Three questions: UTF-8, DBM, hash of lists, ...

Discussion in 'Perl Misc' started by Wes Groleau, Jan 12, 2005.

  1. Wes Groleau

    Wes Groleau Guest

    I've been rooting around in perlutf8, perlencoding, perlunicode,
    and other such things. I think I follow most of it, but there
    are some contradictions. Or I thought there were.

    1. At the moment, my source is pure ASCII, but I want to
    treat it as UTF-8 because the text I work with is UTF-8
    and my editor is configured accordingly. (And data
    can easily become literals in source). I put -CSD on
    my bang-line, which one man page said covers everything
    (except -CL which I did not want for some reason). But
    another man page seemed to say that "use utf8;" covered
    something that -CSD did not, so I put that in, too. Is
    either one interfering with the other in any way?

    2. One of my applications is reading in a large file, finding
    certain patterns, and using them as keys to store everything
    else in a DBM hash (use DBM_File; dbmopen %hash, etc.)
    The input is 99.5% ASCII--only a few French diacritics, one
    copyright symbol, and two Polish characters. Yet adding
    the utf-8 constructs to the script and regenerating the DBM
    made a HUGE difference in the size of the file. Why is
    that?

    3. Say an input file contains key and value pairs, BUT
    there is more than one possible value for a key.
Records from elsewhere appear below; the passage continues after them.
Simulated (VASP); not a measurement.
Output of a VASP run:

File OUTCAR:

    For example, occupations.

    Key Value
    ----------- ---------
    firefighter Fred
    chef Charlotte
    firefighter Felicia

    Can I store a list at the key, or do I have to append
    to a string and split on output?

    If I can store a list, what is the syntax? The following
    is not allowed:


    push (@the_hash{$the_job}, $the_name);


    If the hash is tied with

    use DBM_File;
    dbmopen %the_hash .......

    does that change the answer?


    OK, more than three. :)

    --
    Wes Groleau

    In any formula, constants (especially those obtained
    from handbooks) are to be treated as variables.
     
    Wes Groleau, Jan 12, 2005
    #1
    1. Advertising

  2. Wes Groleau

    Jim Keenan Guest

    Wes Groleau wrote:

    >
    > 3. Say an input file contains key and value pairs, BUT
    > there is more than one possible value for a key.
    >
    > For example, occupations.
    >
    > Key Value
    > ----------- ---------
    > firefighter Fred
    > chef Charlotte
    > firefighter Felicia
    >
    > Can I store a list at the key, or do I have to append
    > to a string and split on output?
    >
    > If I can store a list, what is the syntax? The following
    > is not allowed:
    >
    >
    > push (@the_hash{$the_job}, $the_name);
    >
    >

    But wouldn't this be appropriate?

    push @{$the_hash{$the_job}}, $the_name;



    > If the hash is tied with
    >
    > use DBM_File;
    > dbmopen %the_hash .......


    Shouldn't that be ...?

    use DB_file;

    Jim Keenan
     
    Jim Keenan, Jan 12, 2005
    #2
    1. Advertising

  3. utf-8, was Re: Three questions: UTF-8, DBM, hash of lists, ...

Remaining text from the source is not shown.